2011/09/09

A few reasons why the Japanese government does not (but should) order the evacuation of Fukushima City (pop. 260,000)

It's beyond comprehension why the Japanese government has not ordered the evacuation of Fukushima City. Below I list some possible reasons that explain, but by no means excuse, this failure. These are sentimental and financial considerations that are getting in the way of rational thinking about the necessary measures that need to be taken.
  1. Other cities in Japan have not been exactly keen to welcome evacuees from Fukushima. Despite Japan's reputation for being a unified, group-oriented culture, most people maintain fairly small horizons and their loyalties are to smaller communities. Many farming communities and small towns all over Japan have had a declining population, so one could easily imagine a resettlement program to put people from Fukushima in these areas, but the evacuees are not emotionally ready to resettle, and few towns are ready to welcome them. The government implicitly knows that evacuees would face discrimination (i.e. in finding a spouse) and serious problems of adjustment to a new location.
  2. Many areas of Fukushima outside the limited evacuation zone have levels of contamination comparable to places near Chernobyl that were evacuated quickly by government order. People around the world obviously wonder why a developed, wealthy nation cannot do the same for its own people. But the wealth and high standard of living is precisely the problem. It has allowed people to deceive themselves that the tragedy of relocation under government order could be something that only happens to the miserable and downtrodden in other places.
  3. The evacuation of Chernobyl was also easier to implement because the population had already been dispossessed sixty years earlier by the communist revolution. Many of the residents of the area had come from other parts of the Soviet Union in recent times. In contrast, most people in Fukushima have ties to the land going back centuries. They have emotional bonds to rituals such as visiting ancestors graves, not to mention all the deep bonds to their communities.
  4. The biggest difference is that, in the case of Fukushima, we are talking about a capitalist, democratic society. In order for the government to order an evacuation, it would also have to order the nation's banks to write off every outstanding loan of the businesses and individuals who would leave. Such an evacuation is unprecedented in a capitalist democracy. The Soviet Union was a top-down dictatorship that could simply order people to abandon land that they didn't own anyway. In Japan, no single element of the corporate world or government has the power to order the evacuation of a city the size of Fukushima and adequately support the evacuees.
  5. Anyone with an above-average social status or income would be opposed to seeing the city evacuated. Even people employed at low incomes would still prefer to be gainfully employed. Even if they could claim benefits as an evacuee, they would face an undesirable loss of status and satisfaction in their employment. The wealthier individuals could afford to send their own children to safer locations, without government support.
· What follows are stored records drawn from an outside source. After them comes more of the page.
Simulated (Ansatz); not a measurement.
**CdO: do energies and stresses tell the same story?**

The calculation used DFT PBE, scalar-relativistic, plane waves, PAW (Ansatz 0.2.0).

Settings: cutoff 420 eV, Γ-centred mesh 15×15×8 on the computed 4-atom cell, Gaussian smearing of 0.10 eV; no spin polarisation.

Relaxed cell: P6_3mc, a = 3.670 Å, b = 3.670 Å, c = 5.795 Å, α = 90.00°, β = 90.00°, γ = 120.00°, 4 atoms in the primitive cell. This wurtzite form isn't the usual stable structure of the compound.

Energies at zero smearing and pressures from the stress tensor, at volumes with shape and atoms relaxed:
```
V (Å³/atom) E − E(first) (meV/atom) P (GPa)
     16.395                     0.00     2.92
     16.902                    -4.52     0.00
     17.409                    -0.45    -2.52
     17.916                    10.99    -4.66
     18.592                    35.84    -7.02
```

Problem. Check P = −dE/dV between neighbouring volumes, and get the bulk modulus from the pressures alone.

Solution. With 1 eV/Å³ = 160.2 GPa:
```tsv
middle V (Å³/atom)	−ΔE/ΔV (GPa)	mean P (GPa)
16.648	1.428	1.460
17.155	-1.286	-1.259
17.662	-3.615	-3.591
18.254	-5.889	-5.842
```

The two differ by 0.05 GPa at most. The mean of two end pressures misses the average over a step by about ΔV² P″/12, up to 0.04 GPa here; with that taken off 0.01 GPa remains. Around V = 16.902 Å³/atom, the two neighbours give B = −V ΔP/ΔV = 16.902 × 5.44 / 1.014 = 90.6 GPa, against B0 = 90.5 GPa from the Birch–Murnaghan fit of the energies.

  6. Some might say we should just evacuate the children and mothers for a while, but this would equal the eventual decline of the city. Everyone would know they wouldn't be coming back soon, and everyone would know: no children, no city. Fukushima City would just begin a rapid economic decline shortly after the children left.
  7. Japan used to be called "the country that can't say no" but a recent book by an American diplomat calls it "the country that can't decide." In Japanese culture, hard decisions are avoided, and unpleasant truths are never stated explicitly. When people were evacuated from the villages within 20 kilometers of the nuclear plant, they were told it would be temporary, but the implicit message was known by anyone who had learned even a little of how the area compared with the Chernobyl exclusion zone. It was six months later when a government official was finally able to state, as frankly as is possible in Japanese culture, that no one would be able to come back "for a long time." If Fukushima City needs to be abandoned, it appears that it will take "a long time" for Japanese society to face up to the fact.
Although there are some unique features about the situation in Japan, a nuclear disaster might play out the same way in other countries. It is likely that economic considerations would win out over a cautious approach to children's health. The financial system would not agree to write off all the mortgages it held in the evacuation zone just for the uncertain gamble that the evacuation is necessary to avoid a possible health catastrophe in a few years time. This is why nuclear power is too dangerous to allow to continue. No other industry has the potential for such widespread, lasting destruction.